Mano River Youth Parliament – Liberia’s Chapter Calls on Regional, Continental Bodies to Intervene In Guinea, Ivory Coast Post Elections’ Violence


Monrovia – Amid the tensions and violence that have marred the elections of neighboring Guinea and the Ivory Coast, the Liberia’s Chapter of the Mano River Union Youth Parliament (MRUYP-LC) has called on the Mano River Union (MRU), ECOWAS and the African Union, along with the international community to intervene to stop the violence and the bloodshed.

In a statement read by the Speaker of the MRUYP-LC, Mohammed A. Massaley, the group expressed concern about the troubling humanitarian situation in the Ivory Coast as a result of the violence and called on the government to take the lead in providing shelter and food for people fleeing the conflict.

Said the group: “We are also concerned about the troubling violent and humanitarian situation in the Ivory Coast which follows what appears to be a controversial election. We have received reliable reports from our bordering counties structures about the appalling conditions of Ivorian Citizens who have crossed over to Liberia. We call on the government of Liberia under international humanitarian protocols to provide the necessary support and temporary shelters to our neighboring brothers and sisters.”

According to international media report, at least 30 people have died in clashes leading the Ivorian election held on October 31, 2020, reviving fears for many Ivorians of a repeat of the West African nation’s 2010-2011 post-election crisis when 3,000 people were killed.

President Alassane Ouattara, 78, had said he would step aside after his second term to make way for a new generation, but the sudden death of his chosen successor led him to step in and run for a third term.

The Ivorian leader says a constitutional court ruling approved his third term, allowing him to reset the country’s two-term presidential limit after a 2016 reform.

Opposition leader Henri Konan Bedie, an old Ouattara adversary, called for an active boycott and a campaign of civil disobedience to halt or disrupt the election.

Bedie, 86, and other opposition leaders accused the electoral commission and the constitutional court of favoring the government, making a fair vote impossible.

The weeks before the election saw clashes, mainly between local ethnic groups close to the opposition and Dioula communities seen as loyal to the president, himself a Muslim from the north.

The country’s political feuds are often linked with ethnic identities and regional loyalties.

As a result, thousands have fled the country and now seeking refuge in most parts of Liberia including Nimba, Grand Gedeh and Maryland Counties.

The MRUYP-LC said the circumvention of term limits is one major factor that seriously weakens Africans’ democracy and governance in Africa.

“And this evading term limits in Africa carries far – reaching consequences for the continent’s governance, security, and development,” he group condemns.

Further in the statement, the group catalogued that Africa has seen a reversal in term norms since 2015, and since that time, 13 countries have evaded or overseen further weakening of term limits restrictions that had been in place.
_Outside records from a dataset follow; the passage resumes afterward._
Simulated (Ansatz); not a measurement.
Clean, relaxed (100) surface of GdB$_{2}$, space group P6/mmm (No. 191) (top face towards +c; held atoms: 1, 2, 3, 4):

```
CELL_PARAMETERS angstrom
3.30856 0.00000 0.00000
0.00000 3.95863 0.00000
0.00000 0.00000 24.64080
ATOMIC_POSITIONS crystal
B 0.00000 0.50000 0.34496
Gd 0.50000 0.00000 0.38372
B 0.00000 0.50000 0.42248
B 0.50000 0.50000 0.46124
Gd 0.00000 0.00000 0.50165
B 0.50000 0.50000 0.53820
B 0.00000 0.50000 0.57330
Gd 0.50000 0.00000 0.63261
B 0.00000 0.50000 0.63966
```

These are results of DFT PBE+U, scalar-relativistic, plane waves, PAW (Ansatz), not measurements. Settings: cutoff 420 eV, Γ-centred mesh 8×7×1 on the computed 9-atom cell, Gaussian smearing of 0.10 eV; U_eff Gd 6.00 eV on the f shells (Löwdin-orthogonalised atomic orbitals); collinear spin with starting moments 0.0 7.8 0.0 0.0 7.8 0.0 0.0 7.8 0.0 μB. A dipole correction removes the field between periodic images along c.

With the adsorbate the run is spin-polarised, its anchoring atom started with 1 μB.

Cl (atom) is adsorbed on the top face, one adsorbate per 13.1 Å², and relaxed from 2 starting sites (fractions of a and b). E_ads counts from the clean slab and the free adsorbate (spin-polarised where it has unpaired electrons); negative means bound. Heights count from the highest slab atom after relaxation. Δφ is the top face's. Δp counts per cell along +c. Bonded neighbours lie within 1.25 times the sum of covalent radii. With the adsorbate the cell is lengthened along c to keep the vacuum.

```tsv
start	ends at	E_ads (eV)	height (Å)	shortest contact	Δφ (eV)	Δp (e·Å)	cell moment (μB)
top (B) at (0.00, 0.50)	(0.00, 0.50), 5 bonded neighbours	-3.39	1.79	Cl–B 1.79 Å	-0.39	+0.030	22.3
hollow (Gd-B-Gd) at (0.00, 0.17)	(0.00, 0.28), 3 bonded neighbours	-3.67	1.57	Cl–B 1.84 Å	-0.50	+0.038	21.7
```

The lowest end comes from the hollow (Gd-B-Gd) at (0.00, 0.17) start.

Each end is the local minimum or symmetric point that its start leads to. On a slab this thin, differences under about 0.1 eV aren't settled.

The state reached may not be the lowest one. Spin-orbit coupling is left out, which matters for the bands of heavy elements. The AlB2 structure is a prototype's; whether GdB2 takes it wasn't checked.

According to group, Africa as a continent, has 34 presidential elections scheduled between 2019 and 2021, and in roughly one – third of these elections, the issue of leaders challenging term limits has been central.

“The often controversial means by which these leaders are extending their terms undermines the legitimacy that these electoral processes are intended to generate. Thereby resulting to protestations, brutalization and deaths of ordinary citizens,” the group said.

Following a new constitution passed in a ‘controversial’ 2020 referendum which allows President Alpha Conde to run for third term in 2020 and theoretically a fourth term in 2026, the group said it foresees a high possibility of violence and security threat.

Additionally, it noted that the “adoption of a new constitution in 2016 enabled President Alassane Ouattarra to contest for the third term in 2020 and theoretically fourth term in 2025.”

The lack of effective term limits has resulted in Africa having 10 leaders who have ruled for over twenty years and two dynasties that have been in power for more than fifty years, the group intoned.

On Liberia, the group said “Our country goes to major mid-term elections in December so we call on all parties to take heed from these neighboring countries and avoid all forms of violence.”

It warned that owing to these unhealthy developments, Africa might be the next epic center for civil conflicts in the next ten years if nothing is done to resolve this crucial matter. 

“We are, therefore, loudly calling on the leadership of the Mano River Union (MRU), the Economic Community of West African State (ECOWAS), the African Union (AU), the United Nations (UN), the European Union (EU) and the entire international community to quickly intervene in order to restore peace and stability, good governance and development within the continent.”